Constellation Connections

Our Beliefs and Values Reflected in the Stars

What do you see?

The lesson will begin by students "stargazing" under their tables.

Each table will have a night sky image taped to the bottom of the table. Students will be asked to spend a few minutes gazing at the stars and imaging how they could connect them to create a figure.

Students will gather as a whole group on the carpet to share what they saw. Answers will be recorded by the teacher on a large paper and set aside for further discussion later in the lesson.

What did they see?

Explain that over the years, people all over the world were curious of the night sky. They told stories to each other and even named some combinations of stars. These are called constellations.

Read the story The Biggest Pumpkin: A Tale from Africa. Before reading, remind students that the pumpkin was an important food for the people of Africa.


Why do you think ancient people told stories about the stars?

Why were people curious about the stars?

Does anyone know why the _______ would value ________?

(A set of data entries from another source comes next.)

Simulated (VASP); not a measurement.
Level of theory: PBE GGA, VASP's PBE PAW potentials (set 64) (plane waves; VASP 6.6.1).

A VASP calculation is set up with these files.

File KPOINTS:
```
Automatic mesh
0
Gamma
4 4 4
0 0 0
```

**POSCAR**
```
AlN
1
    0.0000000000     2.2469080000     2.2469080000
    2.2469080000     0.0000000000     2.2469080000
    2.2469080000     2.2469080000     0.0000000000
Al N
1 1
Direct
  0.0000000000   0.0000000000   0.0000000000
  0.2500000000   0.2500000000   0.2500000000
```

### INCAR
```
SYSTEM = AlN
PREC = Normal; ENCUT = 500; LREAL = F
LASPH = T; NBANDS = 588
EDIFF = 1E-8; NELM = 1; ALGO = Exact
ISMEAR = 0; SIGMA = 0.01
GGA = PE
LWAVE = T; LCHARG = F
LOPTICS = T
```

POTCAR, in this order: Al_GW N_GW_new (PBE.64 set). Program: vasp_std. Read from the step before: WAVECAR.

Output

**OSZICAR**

How did their perspective on the world affect their stories and values?

Why did they see it?

Discuss the first four examples of the Pleiades constellation, asking the probing questions below.

Break into pairs and pass out the constellation matching cards. Stress finding the main idea. Check as a whole class when complete. Constellation Matching Cards:

Complete the 3-2-1 as a reflection with a partner: 3 differences, 2 similarities, 1 word

Share ideas as a whole group.


Does anyone know why the _______ would value ________?

TURN AND TALK: Why didn't everyone in the world have the same story?

Is any culture correct? Is any culture incorrect?

What clue helped you know?

Why did YOU see it?

Project all the values from the homework heart map. Revisit the things they saw while stargazing. Make connections between their values.

Dismiss students to their seats to imbed the photo into educreations. They will record how they connected the stars and what they saw. Students may select the original thing that they saw or another object that is very important to them and reflects their values.

As students finish they will return to their desks to begin writing a legend about how the constellation came to be or why it is so important to be placed in the stars.


Why are our perspectives different from ancient people's?

How does your constellation display your beliefs and values?

What affects your perspective?


Share constellations with others.

Visit and leave an answer to one of the questions.